The rhetorical pentagram

The rhetorical pentagram is a useful tool for analysis of non-fiction texts.

Consider how each of the elements is linked to all the others:

Text: What genre is it (e.g. article, speech, essay, interview, propaganda)?

Speaker: Who is the sender, what do we know about the sender’s background, status, views etc.?

Circumstances: What kind of communication is used (e.g. written or oral, media: a newspaper (which kind?), a magazine, a radio broadcast, the internet)? What does this mean to the communication between the sender and the audience?

Audience: Who would be likely to be the receivers of the communication (age, sex, education, nationality, etc.)?

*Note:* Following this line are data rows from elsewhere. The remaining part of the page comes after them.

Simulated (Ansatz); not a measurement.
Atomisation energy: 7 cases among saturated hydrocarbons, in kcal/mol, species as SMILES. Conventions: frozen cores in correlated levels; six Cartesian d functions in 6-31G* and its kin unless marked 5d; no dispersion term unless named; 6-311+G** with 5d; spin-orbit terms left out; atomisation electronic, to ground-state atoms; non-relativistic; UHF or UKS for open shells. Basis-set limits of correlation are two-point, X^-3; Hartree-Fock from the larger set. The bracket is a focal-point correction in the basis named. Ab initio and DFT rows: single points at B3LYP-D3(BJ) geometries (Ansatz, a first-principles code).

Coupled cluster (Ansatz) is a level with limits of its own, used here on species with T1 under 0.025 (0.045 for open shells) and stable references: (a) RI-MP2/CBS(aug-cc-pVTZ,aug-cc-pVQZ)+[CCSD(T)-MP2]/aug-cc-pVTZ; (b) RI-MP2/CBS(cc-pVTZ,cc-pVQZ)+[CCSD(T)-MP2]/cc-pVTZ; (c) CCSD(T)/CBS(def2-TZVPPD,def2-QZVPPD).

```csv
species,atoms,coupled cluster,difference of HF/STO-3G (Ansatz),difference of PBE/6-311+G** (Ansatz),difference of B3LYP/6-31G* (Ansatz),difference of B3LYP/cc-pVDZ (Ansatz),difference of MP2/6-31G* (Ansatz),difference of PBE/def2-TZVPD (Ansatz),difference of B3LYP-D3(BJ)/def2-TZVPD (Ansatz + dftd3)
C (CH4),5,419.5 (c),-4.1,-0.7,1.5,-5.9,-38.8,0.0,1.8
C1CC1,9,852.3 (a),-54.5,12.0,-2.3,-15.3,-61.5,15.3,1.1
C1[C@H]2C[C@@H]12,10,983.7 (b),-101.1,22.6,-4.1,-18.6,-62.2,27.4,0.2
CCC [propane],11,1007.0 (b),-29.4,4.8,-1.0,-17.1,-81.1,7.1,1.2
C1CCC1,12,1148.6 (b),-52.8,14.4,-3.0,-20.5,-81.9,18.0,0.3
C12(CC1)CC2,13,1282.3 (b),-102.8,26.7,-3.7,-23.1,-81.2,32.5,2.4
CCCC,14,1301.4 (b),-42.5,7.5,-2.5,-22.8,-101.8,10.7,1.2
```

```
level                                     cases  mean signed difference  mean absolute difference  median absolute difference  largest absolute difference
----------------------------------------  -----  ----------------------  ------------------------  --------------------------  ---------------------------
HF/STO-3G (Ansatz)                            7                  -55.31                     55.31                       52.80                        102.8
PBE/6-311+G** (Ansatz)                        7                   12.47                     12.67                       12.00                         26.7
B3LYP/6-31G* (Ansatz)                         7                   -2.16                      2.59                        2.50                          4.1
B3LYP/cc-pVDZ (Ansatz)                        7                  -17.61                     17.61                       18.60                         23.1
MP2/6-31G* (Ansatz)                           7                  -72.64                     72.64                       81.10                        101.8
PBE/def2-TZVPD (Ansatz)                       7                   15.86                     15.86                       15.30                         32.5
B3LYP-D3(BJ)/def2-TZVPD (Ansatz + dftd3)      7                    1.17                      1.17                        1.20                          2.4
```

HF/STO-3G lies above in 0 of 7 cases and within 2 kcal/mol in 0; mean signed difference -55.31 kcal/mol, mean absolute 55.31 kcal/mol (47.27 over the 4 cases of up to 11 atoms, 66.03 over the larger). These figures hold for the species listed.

   • The structure of the text
   • The wording of the introduction and conclusion
   • The tone – factual, pompous, humorous, admonitory etc.
   • Use of rhetorical devices such as repetition, rhetorical questions, parallels, opposites
   • Use of figurative language or connotations
   • Use of quotations, intertextuality or references
   • Types of arguments – weak or strong?
   • Use of logos/ethos/pathos appeal

Topic: What themes are dealt with in the text? Toulmin’s model of argumentation can be used to set up the main argument or message of it. How is the message substantiated? Is the presentation e.g. factual, reliable or emotive?

Intention: Is the overall intention with the text to inform, influence, entertain, educate, convince – or?